That much can be agreed upon by nearly everybody in the baseball world.

But just how good?

His career record is 50-54 and has never reached 200 strikeouts. He has finished in the Top 10 in Cy Young voting just one time and making only one All-Star Game (both coming in 2016).

That being said, Quintana is the seventh most valuable pitcher in baseball since the start of the 2013 season, has rattled off four straight 200-inning seasons with ERAs under 4.00 and has a 2.70 ERA over his last seven starts after a rough beginning to the 2017 campaign.

Quintana's worst enemy is the perception that surrounds him. His run support has been a punchline in Chicago for years, dragging down his overall numbers. He's never pitching in the playoffs or on the game's biggest stage.

Jon Lester, meanwhile, is unquestionably heralded as one of the top pitchers in the game. A huge reason for that is his longevity (12-year career) while pitching in two huge markets (Chicago and Boston) and tossing 133.2 postseason innings.

But Quintana and Lester are basically the exact same pitcher.

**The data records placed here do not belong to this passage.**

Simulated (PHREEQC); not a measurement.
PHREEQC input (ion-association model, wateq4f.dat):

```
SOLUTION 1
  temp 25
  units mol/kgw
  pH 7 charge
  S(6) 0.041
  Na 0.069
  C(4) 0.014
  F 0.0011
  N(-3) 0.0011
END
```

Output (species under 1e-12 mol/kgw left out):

Over the last four seasons, the two have the same WAR (21.1). Here's the year-by-year WAR breakdown:

Lester

2017: 1.7
2016: 4.3
2015: 5.0
2014: 5.6
2013: 3.5

Quintana

2017: 2.0
2016: 4.8
2015: 4.8
2014: 5.1
2013: 3.5

Delving even further into peripheral stats, Quintana and Lester are mirror images of each other. They're so similar it's scary:

https://twitter.com/WrigleyRapport/status/885716107671224321?ref_src=twsrc%5Etfw

So for anybody worried about what the Cubs gave up in the deal, think of it from this prism: Theo Epstein and Co. essentially acquired a 28-year-old Jon Lester who is only owed about $32 million over the next 3.5 seasons. Lester will make roughly $85 million in that same span.

Not bad, eh?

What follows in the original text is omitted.